Speech Recognition (STT) and Voice Synthesis (TTS)

Overview

To enable your NLP to process audio signals produced by your user, as well as respond in a natural way, it leverages 3rd party vendor ​Speech-to-Text​ (​STT​) and ​Text-to-Speech​ (​TTS​) functionality, respectively.

An overview of the data flow can be found in NLP Orchestration Implementation section.

Audio utterances from the end user are transmitted via ​WebRTC​ and are directed to the desired 3rd party STT API for conversion to text. The resulting text is then directed to the NLP, as the end user query and processed.

Soul Machines supports Google,​ IBM, AWS and Microsoft ​​STT services.
Soul Machines also supports phrase hints (Google and AWS) for STT services. Phrase hints increase the likelihood that the STT will correctly transcribe domain-specific words and phrases, refer to  the relevant 3rd party vendor documentation. Your Soul Machines technical contact can help with this.

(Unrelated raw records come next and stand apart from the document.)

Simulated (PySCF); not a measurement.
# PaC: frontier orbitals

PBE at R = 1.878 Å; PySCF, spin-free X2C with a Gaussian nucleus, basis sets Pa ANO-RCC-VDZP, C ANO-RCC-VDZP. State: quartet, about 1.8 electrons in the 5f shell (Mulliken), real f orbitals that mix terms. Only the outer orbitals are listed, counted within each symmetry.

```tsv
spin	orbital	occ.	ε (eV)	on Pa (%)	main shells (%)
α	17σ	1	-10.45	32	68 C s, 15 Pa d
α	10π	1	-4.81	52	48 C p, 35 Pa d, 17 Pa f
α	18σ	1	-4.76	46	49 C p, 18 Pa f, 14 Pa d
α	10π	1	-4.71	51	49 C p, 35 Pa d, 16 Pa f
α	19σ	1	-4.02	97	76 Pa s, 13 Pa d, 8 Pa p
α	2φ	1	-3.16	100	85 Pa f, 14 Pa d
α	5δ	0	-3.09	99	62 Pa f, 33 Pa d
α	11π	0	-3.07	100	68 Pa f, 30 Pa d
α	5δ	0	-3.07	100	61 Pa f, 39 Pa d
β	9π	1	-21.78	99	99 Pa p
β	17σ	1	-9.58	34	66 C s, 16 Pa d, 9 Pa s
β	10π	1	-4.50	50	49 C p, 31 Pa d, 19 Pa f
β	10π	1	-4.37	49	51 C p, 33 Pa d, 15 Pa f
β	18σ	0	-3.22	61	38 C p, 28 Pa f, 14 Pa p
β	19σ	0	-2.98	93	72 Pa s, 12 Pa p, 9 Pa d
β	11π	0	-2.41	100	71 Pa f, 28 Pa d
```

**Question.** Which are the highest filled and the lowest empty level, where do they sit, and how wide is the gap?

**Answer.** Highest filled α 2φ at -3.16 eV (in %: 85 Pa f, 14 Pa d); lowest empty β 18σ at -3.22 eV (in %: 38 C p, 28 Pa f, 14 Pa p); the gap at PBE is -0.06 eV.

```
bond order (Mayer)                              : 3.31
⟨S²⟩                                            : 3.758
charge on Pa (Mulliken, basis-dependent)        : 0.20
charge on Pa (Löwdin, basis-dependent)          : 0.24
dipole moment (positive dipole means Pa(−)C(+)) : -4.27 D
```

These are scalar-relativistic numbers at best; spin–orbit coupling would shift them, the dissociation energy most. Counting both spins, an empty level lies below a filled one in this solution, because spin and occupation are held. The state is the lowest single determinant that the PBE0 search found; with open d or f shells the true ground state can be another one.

Text responses generated by the NLP are first pre-processed by your Soul Machines Persona Server for parsing of ​Emotional Markup Language​ (​EML​), with the remaining static text processed by the TTS service. The final output is the voiced content, uttered by your Digital Person​. Soul Machines​ supports ​Google, ​Microsoft, and ​AWS Polly ​TTS services. Soul Machines supports a number of voice services configuration options including; language, accent, speed of dialogue, and other voice components.

The entire speech stack (STT/NLP/TTS) is hosted by the Soul Machines customer’s chosen provider, and API keys for these services must be provided to Soul Machines, as described in the NLP Integration​​ section.